Validation Desperation

Validation Desperation

Anne Lammot writes,

Good writing is about telling the truth. We are a species that needs and wants to understand who we are. Hope is the power of being cheerful in circumstances that we know to be desperate. Writing can be a pretty desperate endeavor, because it is about some of our deepest needs: our need to be visible, to be heard, our need to make sense of our lives, to wake up and grow and belong.

I stumbled upon this today, and it got under my skin. This past week has been frustrating for a whole host of reasons: Waiting for responses to submissions, and not knowing if they were even received. Waiting for responses from people to whom I’ve posed questions.   Wondering if anyone benefits from anything I put energy into during the day.   Waiting for acknowledgement that what I’m doing is good, is ok, is important enough to be doing.  Encouraging people to not let other people’s actions dictate their happiness…… while I let other people’s actions, or lack thereof, dictate my happiness.   I tend to be an advocate of letting things go, being present and finding deeper meaning in the little things in life.   So, to top it off I feel vaguely hypocritical since I’ve been holding on tightly to things that want to stay slippery, and I’ve been absent from the present more often than I would like to admit. Basically, I’ve been putting my contentment under condition.

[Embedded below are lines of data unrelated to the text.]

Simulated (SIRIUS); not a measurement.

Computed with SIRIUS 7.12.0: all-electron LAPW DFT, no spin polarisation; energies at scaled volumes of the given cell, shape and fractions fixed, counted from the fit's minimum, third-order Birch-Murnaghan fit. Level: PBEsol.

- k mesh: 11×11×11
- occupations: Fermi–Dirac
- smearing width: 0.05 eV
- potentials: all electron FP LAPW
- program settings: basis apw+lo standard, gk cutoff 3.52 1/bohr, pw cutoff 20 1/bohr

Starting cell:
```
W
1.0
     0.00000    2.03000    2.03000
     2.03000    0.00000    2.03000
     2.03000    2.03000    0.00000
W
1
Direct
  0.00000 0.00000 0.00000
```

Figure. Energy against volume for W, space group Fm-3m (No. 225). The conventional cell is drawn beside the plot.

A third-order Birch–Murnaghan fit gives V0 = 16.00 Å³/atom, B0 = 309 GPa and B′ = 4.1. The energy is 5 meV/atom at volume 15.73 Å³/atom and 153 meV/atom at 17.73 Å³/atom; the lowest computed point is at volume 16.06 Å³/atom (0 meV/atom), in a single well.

“I’ll feel better once I hear either way from the editor.”

“I’ll feel better when I know what’s going on with that event later in the fall.”

“I’ll feel better when one more person lets me know that they appreciate my efforts.”

“I’ll feel better when I can really know that my work matters.”

As Lammot acknowledges, it can feel desperate.

I got back into informal creative writing six years ago when my sister-in-law threw out the idea of starting a blog. So I started a blog and just kept returning to it month after month when I felt like I had something to say. Usually after writing something I’d think, “Well, that’s it. I will never again think of anything else to write.” Fast forward to the present, and I still think that, hundreds of blog posts later. Six years ago I remember thinking, “I wonder if anyone will ever even read this.” Fast forward to the present and I still think that, hundreds of blog posts and Facebook “likes” and comments later.

I’ve always been the quiet one. I used to fight it with my whole being and wish for nothing else than to be the one whom always knew what to say and could say it without hesitation.  I don’t do that much anymore, and I’m thankful for that.  Perhaps writing has evolved into my way of putting my perspective out there and making sure that I do have a voice. It’s been my way of being visible and of being heard and a way to try to make sense of what’s going on in life. It’s been like joining a conversation that I never knew how to join before I figured out how to speak without using my vocal chords. These days I do better at life as a verbal person – my day job, after all, requires having conversations with up to 20 different people per day. You could say that I’ve grown, as people are wont to do as they get older. But my voice is still most effective when it’s in words on a page.

So why then, with all of this writing and talking that I can now do, have I felt so frustrated this week? It could be the energy of waiting, which is a heavy energy to hold for a long time. It could be lingering burnout from a job that requires more talking that I’m suited for. It could be interacting with people who are dissatisfied with their lives and not knowing if my words are doing any good as they move through their struggles. It could be so many things. But I think at the core it’s because I haven’t been trusting my life to tell the truth of who I am.  I’ve been relying on validation from others instead.

 We are a species that wants and needs to understand who we are.

We so often tie our understanding of who we are to our perception of how others view us.  And when we do that, we give away the power to live into our own truth.

At the end of the day, maybe all we can do, to use the words of Zadie Smith, is “tell the truth through whichever veil comes to hand — but tell it.”

 

  • Mary

    I feel like you are inside my head and not sure what I am waiting for…Thank you…

    “So, to top it off I feel vaguely hypocritical since I’ve been holding on tightly to things that want to stay slippery, and I’ve been absent from the present more often than I would like to admit. Basically, I’ve been putting my contentment under condition.